In the wake of record gasoline prices during the past year, the recent upward spiral in crude oil prices mean consumers must now face significantly higher heating bills this winter, according to IBISWorld.


"As crude oil prices approach $100 a barrel, and The National Oceanic and Atmospheric Administration predicting a colder winter than in recent years (1.3 percent cooler than last winter), consumers will almost certainly spend record amounts to heat their homes this winter," said George Van Horn, senior analyst, IBISWorld. "The impact of unprecedented crude oil prices will range from moderate, higher, and sharply higher winter heating costs depending on the type of fuel consumers use to heat their homes."

"Since crude oil prices account for about 58 percent of the cost of heating oil, the impact of higher crude prices is very direct for the seven percent of Americans who heat their homes with fuel oil," said Mr. Van Horn. Citing data released by the Department of Energy in October, he added, "Fuel oil prices may increase up to 16 percent this winter. He added, "Five percent of Americans who use propane for heating will be hit hard as well as the cost of propane is expected to jump up to 12.9 percent this year over last."

"Other forms of heating have somewhat better near-term pricing conditions," added Mr. Van Horn. Prices for natural gas, the largest source of residential heating fuel across the nation, (58 percent), are expected to rise six to seven percent over prices a year ago. Electricity prices are forecast to rise a relatively mild 2.3 percent, impacting approximately 30 percent of American households."

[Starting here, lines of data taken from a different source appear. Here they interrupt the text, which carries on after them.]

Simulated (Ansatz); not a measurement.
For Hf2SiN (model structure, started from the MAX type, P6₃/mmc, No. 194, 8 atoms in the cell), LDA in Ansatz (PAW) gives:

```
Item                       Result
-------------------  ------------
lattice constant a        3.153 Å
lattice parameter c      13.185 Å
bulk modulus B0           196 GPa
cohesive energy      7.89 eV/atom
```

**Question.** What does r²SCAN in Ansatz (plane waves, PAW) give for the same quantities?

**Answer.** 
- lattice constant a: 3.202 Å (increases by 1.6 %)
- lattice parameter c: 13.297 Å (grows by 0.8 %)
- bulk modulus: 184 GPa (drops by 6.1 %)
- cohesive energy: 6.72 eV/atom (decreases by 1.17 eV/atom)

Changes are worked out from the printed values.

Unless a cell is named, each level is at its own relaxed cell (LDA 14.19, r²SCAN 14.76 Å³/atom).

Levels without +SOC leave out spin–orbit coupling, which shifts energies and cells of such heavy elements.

"The prospect of higher fuel costs, along with weather uncertainties, is fueling consumer anxiety," said Mr. Van Horn. "Unfortunately, with both elements of the heating bill rising, something that has not happened since the winter of 2002/2003, consumers are left with few options in the near-term other than to pay more to heat their homes this winter. Combining higher heating bills with recently declining consumer confidence levels provides a cautious outlook for consumer spending during the holidays and in the months ahead."

Nationally, the combined effect of higher input costs, the relative sizes of the residential fuel markets (heating oil, natural gas, propane, and electricity) and some growth in consumption could produce a nationwide increase in home heating expenditures of 10 percent versus a year ago.

Consumers Have Few Options In The Short-term

According to Mr. Van Horn, "For homeowners facing the most significant price increases, their options in the short-term are relatively limited. For example, the ability for fuel oil users to take advantage of natural gas prices is limited by the proximity of gas pipelines and conversion costs. Where available, natural gas competes on price (which remain competitive), delivery consistency and convenience versus other forms of heating supplies."

Mr. Van Horn also noted that the difficulty of managing price risk for residential consumers can be illustrated by the experience of "gas marketing firms". As energy services went through various stages of deregulation in the '80's and '90's, natural gas consumers were presented the ability to contract/price their gas through companies independent of those that physically deliver the fuel to the home. While the presence of "gas marketing" companies probably did add to the efficiency of the marketplace, the number of firms still involved in these services has swung dramatically. From 51 firms in 1986 to more than 350 in 1994, there may only slightly more than 100 currently.

Energy Efficient Products And Alternative Energy Sources On The Horizon

Longer term, IBISWorld expects the ability to insulate consumers from erratic fuel costs will come from continuing improvements in energy efficient products and alternative energy sources. The current momentum behind green marketing is encouraging and can affect consumer and industrial users, as well as energy producers. If and when corporate branding includes accomplishments in energy efficiency and conservation and resonates with consumers, the number of home energy audits and use of efficient light bulbs, appliances and furnaces should indeed pick up speed.

With crude oil approaching record prices in real terms, Mr. Van Horn said, "We may be closer to the tipping point where alternative energy investments will begin to gain more traction." He added, "To see a significant development of alternative energy facilities, a variety of conditions will need to line up correctly. Investors need confidence that energy prices will remain at high levels for an extended period of time. The investment in and adoption of new technologies is also sensitive to state and Federal policy supported financial inducements and the willingness of local communities to build commercial facilities.

Mr. Van Horn added, "On a much smaller scale, these same factors apply to residential applications of alternative energy. The Energy Policy Act of 1992 has been renewed and expanded several times (most recently in 2006) and as of 2005 contains benefits for residential and small businesses. The installation of renewable energy systems in dwellings or small businesses will attract a 25 percent rebate of spending on qualifying equipment or $3,000, whichever is less. Financial requirements aside, IBISWorld does expect that alternative residential systems may experience higher adoption rates in rural vs. urban areas as fewer community concerns may exist."